Molecular dynamics study of the thermal conductivity in nanofluids

TL;DR

This study uses molecular dynamics simulations to investigate how nanoparticle concentration affects the thermal conductivity of nanofluids, revealing that only low volume fractions enhance conductivity.

Contribution

It introduces a detailed simulation approach combining EMD and NEMD to analyze nanofluid thermal conductivity, considering nanoparticle dispersion and aggregation effects.

Findings

Low volume fractions (2-3%) increase conductivity.

Nanoparticle aggregation does not significantly affect conductivity.

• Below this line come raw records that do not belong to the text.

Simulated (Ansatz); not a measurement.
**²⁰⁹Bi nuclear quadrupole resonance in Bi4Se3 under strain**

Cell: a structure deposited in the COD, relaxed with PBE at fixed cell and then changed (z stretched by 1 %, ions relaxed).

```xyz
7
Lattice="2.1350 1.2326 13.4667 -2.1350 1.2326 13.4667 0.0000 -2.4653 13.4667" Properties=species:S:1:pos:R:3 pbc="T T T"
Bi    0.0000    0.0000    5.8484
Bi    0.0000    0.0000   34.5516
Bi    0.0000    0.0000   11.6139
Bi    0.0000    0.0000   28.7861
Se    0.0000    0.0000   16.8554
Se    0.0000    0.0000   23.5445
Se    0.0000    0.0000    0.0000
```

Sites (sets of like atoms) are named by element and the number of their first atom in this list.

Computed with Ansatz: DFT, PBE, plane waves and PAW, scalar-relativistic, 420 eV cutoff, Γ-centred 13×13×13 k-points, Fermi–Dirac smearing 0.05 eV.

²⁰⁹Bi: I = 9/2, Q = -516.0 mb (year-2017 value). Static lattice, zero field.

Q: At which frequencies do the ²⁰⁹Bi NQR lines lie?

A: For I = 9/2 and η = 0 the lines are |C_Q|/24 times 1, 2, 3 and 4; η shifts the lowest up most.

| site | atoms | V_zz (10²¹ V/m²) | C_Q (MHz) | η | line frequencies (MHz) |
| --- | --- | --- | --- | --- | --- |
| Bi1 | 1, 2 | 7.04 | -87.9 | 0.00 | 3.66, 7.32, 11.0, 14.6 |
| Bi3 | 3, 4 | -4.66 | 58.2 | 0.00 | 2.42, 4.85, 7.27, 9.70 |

Higher volume fractions do not enhance thermal conductivity.

Abstract

We evaluate the thermal conductivity of a model nanofluid at various volume fractions of nanoparticles with equilibrium (EMD) and non-equilibrium (NEMD) molecular dynamics simulations. The Green-Kubo formalism is used for the EMD simulations while a net heat flux is imposed on the system for the NEMD simulations. The nanoparticle-nanoparticle, fluid-fluid and fluid-nanoparticle interactions are all taken as Lennard-Jones potentials. An empirical parameter is added to the attractive part of the potential to control the hydrophilicity of the nanoparticles, hence controlling how well dispersed are the nanoparticles in the base fluid. The results show that the aggregation of the nanoparticles does not have a measurable effect on the conductivity of the nanofluid. Nanofluids with volume fractions of 2% and 3% show an enhanced conductivity with respect to the bulk fluid. Surprisingly, nanofluids with higher volume fractions did not show any enhancement of the conductivity.